This architecture enables fault-tolerant distributed computing with automatic recovery, lineage tracking, and optimized data locality.

Capabilities

SparkContext and Configuration

The main entry point for Spark applications, providing methods to create RDDs, manage configuration, and control cluster resources.

class SparkContext(config: SparkConf)
class SparkConf(loadDefaults: Boolean = true)

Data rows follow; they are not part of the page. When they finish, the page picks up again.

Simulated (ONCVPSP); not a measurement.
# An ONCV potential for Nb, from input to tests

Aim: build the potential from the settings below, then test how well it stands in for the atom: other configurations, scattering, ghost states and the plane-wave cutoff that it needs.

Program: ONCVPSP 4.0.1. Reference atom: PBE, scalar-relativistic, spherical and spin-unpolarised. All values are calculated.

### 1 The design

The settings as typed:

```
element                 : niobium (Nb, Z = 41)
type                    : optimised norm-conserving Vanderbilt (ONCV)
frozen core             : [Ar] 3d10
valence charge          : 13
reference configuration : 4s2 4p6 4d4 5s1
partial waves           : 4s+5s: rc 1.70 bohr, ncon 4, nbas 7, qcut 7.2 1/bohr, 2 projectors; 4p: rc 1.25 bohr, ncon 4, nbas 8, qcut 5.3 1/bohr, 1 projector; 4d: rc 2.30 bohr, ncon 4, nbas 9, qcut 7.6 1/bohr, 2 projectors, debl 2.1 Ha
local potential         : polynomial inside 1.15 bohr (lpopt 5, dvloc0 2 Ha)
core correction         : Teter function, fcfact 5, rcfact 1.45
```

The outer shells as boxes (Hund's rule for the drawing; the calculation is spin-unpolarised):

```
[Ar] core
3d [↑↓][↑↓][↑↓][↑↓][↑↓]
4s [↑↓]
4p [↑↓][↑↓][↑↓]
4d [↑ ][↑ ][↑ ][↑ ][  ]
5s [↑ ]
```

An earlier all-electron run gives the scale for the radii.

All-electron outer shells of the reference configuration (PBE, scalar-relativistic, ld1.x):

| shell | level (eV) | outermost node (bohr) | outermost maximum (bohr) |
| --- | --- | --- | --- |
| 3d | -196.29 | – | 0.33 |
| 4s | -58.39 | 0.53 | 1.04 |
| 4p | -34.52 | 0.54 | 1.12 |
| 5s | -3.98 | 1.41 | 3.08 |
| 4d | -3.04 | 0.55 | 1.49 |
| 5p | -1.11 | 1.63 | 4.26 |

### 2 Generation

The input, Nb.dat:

// Key SparkContext methods
def parallelize[T: ClassTag](seq: Seq[T], numSlices: Int = defaultParallelism): RDD[T]
def textFile(path: String, minPartitions: Int = defaultMinPartitions): RDD[String]
def broadcast[T: ClassTag](value: T): Broadcast[T]
def longAccumulator(name: String): LongAccumulator
def stop(): Unit

SparkContext and Configuration

RDD Operations

Core distributed dataset operations including transformations (lazy) and actions (eager execution).

abstract class RDD[T: ClassTag]

// Core transformations
def map[U: ClassTag](f: T => U): RDD[U]
def filter(f: T => Boolean): RDD[T]
def flatMap[U: ClassTag](f: T => TraversableOnce[U]): RDD[U]
def union(other: RDD[T]): RDD[T]
def distinct(): RDD[T]

// Core actions  
def collect(): Array[T]
def count(): Long
def reduce(f: (T, T) => T): T
def foreach(f: T => Unit): Unit

RDD Operations

Key-Value Operations

Specialized operations available on RDDs of key-value pairs, including joins, grouping, and aggregations.

// Available on RDD[(K, V)] via implicit conversion
def groupByKey(): RDD[(K, Iterable[V])]
def reduceByKey(func: (V, V) => V): RDD[(K, V)]
def join[W](other: RDD[(K, W)]): RDD[(K, (V, W))]
def leftOuterJoin[W](other: RDD[(K, W)]): RDD[(K, (V, Option[W]))]
def aggregateByKey[U: ClassTag](zeroValue: U)(seqOp: (U, V) => U, combOp: (U, U) => U): RDD[(K, U)]

Key-Value Operations

Broadcast Variables and Accumulators

Shared variables for efficient data distribution and accumulation across cluster nodes.

abstract class Broadcast[T: ClassTag]
def value: T
def unpersist(): Unit

abstract class AccumulatorV2[IN, OUT]
def add(v: IN): Unit
def value: OUT
def reset(): Unit

Broadcast Variables and Accumulators

Data I/O and Persistence

Input/output operations for various data sources and RDD caching strategies.

// Input operations
def textFile(path: String): RDD[String]
def sequenceFile[K, V](path: String): RDD[(K, V)]
def hadoopRDD[K, V](conf: JobConf, inputFormat: Class[_ <: InputFormat[K, V]]): RDD[(K, V)]

// Persistence
def persist(newLevel: StorageLevel): RDD[T]
def cache(): RDD[T]
def unpersist(): RDD[T]

Data I/O and Persistence

Types

// Core configuration
class SparkConf(loadDefaults: Boolean = true) {
  def set(key: String, value: String): SparkConf
  def setAppName(name: String): SparkConf  
  def setMaster(master: String): SparkConf
  def get(key: String): String
}

// Storage levels
object StorageLevel {
  val NONE: StorageLevel
  val MEMORY_ONLY: StorageLevel
  val MEMORY_AND_DISK: StorageLevel
  val MEMORY_ONLY_SER: StorageLevel
  val DISK_ONLY: StorageLevel
}

// Partitioning
abstract class Partitioner {
  def numPartitions: Int
  def getPartition(key: Any): Int
}

case class HashPartitioner(partitions: Int) extends Partitioner

// Binary data representation
class PortableDataStream(
  isDirectory: Boolean,
  path: String,
  length: Long,
  modificationTime: Long
) {
  def open(): DataInputStream
  def toArray(): Array[Byte]
}